Students and Teachers Adjust to Distance Learning

Extroverts struggle with Online Classes; Introverts Love it


Some students like distance learning more than others; the same hold true for teachers.

Carly Torres, News Editor

Distance learning has been an adjustment for Alta High Students as we begin our final quarter of the 2019-2020 school year. Some students feel that this change has been beneficial to them, while others are having a harder time getting used to this new reality.

“I personally don’t like school at the moment because for me, it’s hard to force myself to have a set time to work at things.”, Samantha Shiba explained, “It’s hard to manage yourself just because when you’re spending that much time at home it feels like vacation.”

Many Alta Hawks are finding it hard to have the motivation to get started and complete their work when it needs to be completed. This can be problematic because without motivation, assignments rarely get done. There are also distractions at home, like technology, siblings, and parents telling you to do chores or exercise. These distractions keep students from completing their daily work.

Louren Hodges stated, “I definitely miss the socialization, seeing my friends everyday, and asking teachers questions.”

Not seeing people face to face has taken a toll on many. Extroverts are finding it difficult to go without talking to people everyday. Introverts, on the other hand, may think that social distancing is great. The situation all depends on who you are talking to and how you look at it.

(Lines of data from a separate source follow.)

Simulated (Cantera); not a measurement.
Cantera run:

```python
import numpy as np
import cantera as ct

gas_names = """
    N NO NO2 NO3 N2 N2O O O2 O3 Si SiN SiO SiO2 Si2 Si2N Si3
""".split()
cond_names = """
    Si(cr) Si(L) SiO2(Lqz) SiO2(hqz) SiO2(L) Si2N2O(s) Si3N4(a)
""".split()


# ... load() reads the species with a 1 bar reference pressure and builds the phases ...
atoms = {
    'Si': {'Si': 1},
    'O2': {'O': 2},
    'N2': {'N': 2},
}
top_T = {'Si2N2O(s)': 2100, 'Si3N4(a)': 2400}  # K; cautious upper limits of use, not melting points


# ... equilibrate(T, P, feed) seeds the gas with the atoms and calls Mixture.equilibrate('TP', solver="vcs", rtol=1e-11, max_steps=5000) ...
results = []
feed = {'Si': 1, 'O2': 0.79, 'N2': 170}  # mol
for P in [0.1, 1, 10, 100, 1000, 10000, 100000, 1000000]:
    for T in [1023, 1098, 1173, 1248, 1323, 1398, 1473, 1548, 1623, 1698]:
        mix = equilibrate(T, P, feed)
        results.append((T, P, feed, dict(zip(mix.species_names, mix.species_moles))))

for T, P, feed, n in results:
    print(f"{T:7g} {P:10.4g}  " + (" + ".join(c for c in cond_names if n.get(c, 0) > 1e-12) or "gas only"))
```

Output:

“I enjoy online school because it gives me more time to be able to do my work and I can sit on my bed and do my homework.”, Nick Smith continued, “It’s glorious.”

Online school allows students to be more in control of when they learn and how they learn. Hodges likes that she can learn and complete her work at her own pace without the pressure of a classroom environment. Distance learning also allows students to stay in their pajamas and even their beds, which is a bonus.

The opinions of online school range from great to awful, depending on whom you are talking to.

Online learning has obviously impacted students tremendously, but they aren’t the only stakeholder impacted by the school soft closure. Teachers also face huge challenges with developing curriculum, posting to Canvas, and staying on top of the hundreds of assignments every day. All interviewed said it has been a huge adjustment and they all want to be in the classroom with their students and miss having daily interaction.

Debate Coach Sydnie Schoepf said that most of what she does in the classroom is effective because if personal interactions. “Getting kids engaged when I can’t be there to explain and encourage them … that’s hard.”

On the side of frustration, engaging everyone is another big problem. It’s time consuming to check Canvas and make sure people are logging in and when they don’t log in and engage, it presents a whole set of problems. Some students have reasons for not doing work, but on the whole, those who don’t engage just don’t want to do the work. “I think the hardest thing is seeing kids working to fulfill expectations and then seeing so many others who aren’t doing their work,” said Ms. Camille Graff.

Teacher Denise Ferguson said online school has been an adjustment. She loves not waking up at 5:30 every morning, but she would go back to that in an instant now. “The most frustrating part of distance learning is communication and connecting with every students. “It’s difficult to reach everyone all the time,” she said. “Some students don’t read email, look at texts, and just want to stay unnoticed and ignoring communications is their way out of it. Communications naturally break down which has been frustrating.”

Mrs. Ferguson said she has started making personal phone calls to connect with students and encourage class participation.

Teachers go into teaching because they like to interact with others and they miss their students. “The hardest thing for me is lack of interaction with my students,” said Ms. Peggy Deveney. “Not having personal contact with them is hard.”

Several said they simply miss their students’ voices. And Mrs. Lantis especially misses saying, “Please put away your phones.”